Shakespeare famously asked “What’s in a name?” A great deal, as it turns out, since the words used to describe things affects how we perceive them and think about them. Perhaps it’s the rapid rate of change that makes technology particularly susceptible to the effects of how we use words to describe things. Terms too precise can simply cease to be used, while overly casual application of terms can obscure important distinctions.
This seems to be the case when folks talk about “artificial” and “surrogate” keys. Let’s take a closer look. Everyone seems to agree that a “natural” key is some characteristic out there in the real world that can serve as a key in a database. Employees already have a social security number (or social insurance number, or whatever your country calls it). If you were creating a table of employees you might well use this unique value as a key. In contrast with “natural keys”, however, many people use “artificial keys” and “surrogate keys” as if they were synonymous; in doing so an important distinction can be lost. Long before there were computers numbers were assigned to, say, purchase orders. These numbers are “artificial” in the sense that they are automatically generated and the actual numerical value has no intrinsic meaning. Order numbers, however, are used not just by computers as keys. Employees use them, and certainly customers may call up and inquire about a particular order number. Originally, in the early days of database technology, the term “surrogate key” was used to talk about values pointing to the physical location of records in a database. These values are internal to the database and are not available to database user, nor would any database user want them. We won’t consider that meaning here, though the concept might well be applied to the “uniquified” key SQL Server creates when building a clustered index on a non-unique column.
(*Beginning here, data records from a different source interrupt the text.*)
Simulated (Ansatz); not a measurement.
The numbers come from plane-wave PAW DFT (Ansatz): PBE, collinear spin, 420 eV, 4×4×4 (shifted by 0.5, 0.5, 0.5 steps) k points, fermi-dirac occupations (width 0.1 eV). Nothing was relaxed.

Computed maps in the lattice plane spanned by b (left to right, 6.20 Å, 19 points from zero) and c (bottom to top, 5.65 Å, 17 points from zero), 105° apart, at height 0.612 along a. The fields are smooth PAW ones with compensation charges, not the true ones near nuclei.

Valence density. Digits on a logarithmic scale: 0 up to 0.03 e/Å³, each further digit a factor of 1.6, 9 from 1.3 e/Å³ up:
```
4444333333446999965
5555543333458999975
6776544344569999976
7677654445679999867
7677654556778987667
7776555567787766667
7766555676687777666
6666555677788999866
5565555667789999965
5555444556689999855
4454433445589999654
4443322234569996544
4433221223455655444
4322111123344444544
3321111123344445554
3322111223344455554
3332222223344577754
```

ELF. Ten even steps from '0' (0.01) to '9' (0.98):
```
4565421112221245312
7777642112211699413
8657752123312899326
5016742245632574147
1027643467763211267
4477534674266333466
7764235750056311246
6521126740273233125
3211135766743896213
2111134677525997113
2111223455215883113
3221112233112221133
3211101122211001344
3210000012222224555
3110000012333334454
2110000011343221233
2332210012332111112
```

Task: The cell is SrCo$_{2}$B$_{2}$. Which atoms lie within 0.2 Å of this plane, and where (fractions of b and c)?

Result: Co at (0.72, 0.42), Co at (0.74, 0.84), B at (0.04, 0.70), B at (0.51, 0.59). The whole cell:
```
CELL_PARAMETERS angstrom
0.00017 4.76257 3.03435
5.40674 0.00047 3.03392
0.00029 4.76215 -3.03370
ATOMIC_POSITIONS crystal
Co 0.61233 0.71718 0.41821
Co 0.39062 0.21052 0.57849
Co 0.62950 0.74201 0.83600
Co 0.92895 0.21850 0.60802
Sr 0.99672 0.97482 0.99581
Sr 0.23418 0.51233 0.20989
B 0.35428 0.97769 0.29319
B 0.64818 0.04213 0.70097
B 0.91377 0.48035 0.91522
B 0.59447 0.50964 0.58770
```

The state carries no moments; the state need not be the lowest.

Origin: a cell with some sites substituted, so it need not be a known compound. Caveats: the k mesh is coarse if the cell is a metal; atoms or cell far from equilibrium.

We’ll consider the more common distinction of the word “surrogate”, which is to refer to a key created by database designers solely for the internal use of the database, not for use by staff workers or database users. One of the more common examples of a surrogate key is in data warehouses where a date is uniquely identified by an integer, not by a datetime datatype. The actual datetime value, along with its associated characteristics, can always be looked up in the dimension table. In some cases, this can provide performance benefits, particularly if the datetime datatype employed takes up more bytes than an integer. There is another potential value to an integer surrogate as well. Specific integers can be used to capture meanings unavailable using datetime datatypes, for example “not applicable” or “date to be determined”.
To sum up, natural keys are existing characteristic values of database objects that serve as keys. Artificial keys are generated automatically and have no intrinsic meaning, but are important to database users in their work. Surrogate keys are created by database developers for some specific design purpose and are meaningless to, and not to be used by, clerical staff and database users.